FIG. 47 is a block diagram of a functional configuration of the master server 1501 (information managing apparatus). The master server 1501 includes a receiving unit 4701, a common compressed parameter generating unit 4702, a common Huffman tree generating unit 4703, an expanding unit 4704, a compressing unit 4705, a reconfiguring unit 4706, and a transmitting unit 4707. Functions of the units from the receiving unit 4701 to the transmitting unit 4707 are implemented by, for example, causing the CPU 101 to execute a program stored in the storage area such as the ROM 102, the RAM 103, and the magnetic disc 105 depicted in FIG. 1, or by the I/F 109.
The receiving unit 4701 has a function of receiving data transmitted from the slave server 1502-1. More specifically, for example, the receiving unit 4701 receives the sets of archives 200-1 to 200-N and the Huffman trees h-1 to h-N from the slave servers 1502-1 to 1502-N.
The common compression parameter generating unit 4702 has a function of generating the common compression parameter P for all sets of archives 200-1 to 200-N. More specifically, for example, as depicted in FIG. 38, the compression parameters P1 and P2 included in the sets of archives 200-1 and 200-2 received from the slave servers 1502-1 and 1502-2 are extracted. The common compression parameter P is generated by summing, for each character, the frequency of appearance of the extracted compression parameters P1 and P2. The generated common compression parameter P is transmitted to the common Huffman tree generating unit 4703 and the archives generating unit 4713.
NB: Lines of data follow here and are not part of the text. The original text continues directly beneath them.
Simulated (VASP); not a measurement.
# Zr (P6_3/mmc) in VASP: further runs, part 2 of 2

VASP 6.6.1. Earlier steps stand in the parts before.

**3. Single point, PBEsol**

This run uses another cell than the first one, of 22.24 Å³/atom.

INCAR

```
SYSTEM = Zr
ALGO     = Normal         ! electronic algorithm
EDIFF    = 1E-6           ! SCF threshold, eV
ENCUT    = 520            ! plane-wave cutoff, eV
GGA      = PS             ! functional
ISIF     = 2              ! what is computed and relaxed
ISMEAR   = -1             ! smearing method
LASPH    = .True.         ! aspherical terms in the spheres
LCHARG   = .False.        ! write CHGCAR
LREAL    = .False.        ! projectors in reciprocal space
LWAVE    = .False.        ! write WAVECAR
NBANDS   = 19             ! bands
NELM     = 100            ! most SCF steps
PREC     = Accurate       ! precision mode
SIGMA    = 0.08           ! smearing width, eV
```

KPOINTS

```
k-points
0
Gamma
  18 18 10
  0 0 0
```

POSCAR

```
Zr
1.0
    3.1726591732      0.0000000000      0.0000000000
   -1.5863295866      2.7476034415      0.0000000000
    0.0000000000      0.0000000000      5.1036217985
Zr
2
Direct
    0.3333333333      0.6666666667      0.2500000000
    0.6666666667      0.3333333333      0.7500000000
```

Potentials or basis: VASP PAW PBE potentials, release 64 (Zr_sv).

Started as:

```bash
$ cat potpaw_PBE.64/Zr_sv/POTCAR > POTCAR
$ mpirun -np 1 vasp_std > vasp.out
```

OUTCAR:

The common Huffman tree generating unit 4703 has a function of generating the common Huffman tree H for all sets of archives 200-1 to 200-N. More specifically, for example, the common Huffman tree generating unit 4703 generates the common Huffman tree H by allocating “0” and “1” to characters in descending order of the frequency of appearance of the common compression parameter P using the binary search (see FIGS. 22 and 23). The generated common Huffman tree is transmitted to the expanding unit 4704 and the archives generating unit 4713.
The expanding unit 4704 has a function of expanding the compressed file group f included in the archives 200-1 for each set of archives 200-I. The Huffman tree used in the expansion process is the Huffman tree h-1 transmitted together with the archives 200-I. For example, as depicted in FIG. 44, the file group Fa to be searched is formed by expanding the compressed file group fa using the Huffman tree h-1 that is used for the compression of the compressed file group fa. Similarly, the file group Fb to be searched is obtained by expanding the compressed file group fb using the Huffman tree h-2 that is used for the compression of the compressed file group fb.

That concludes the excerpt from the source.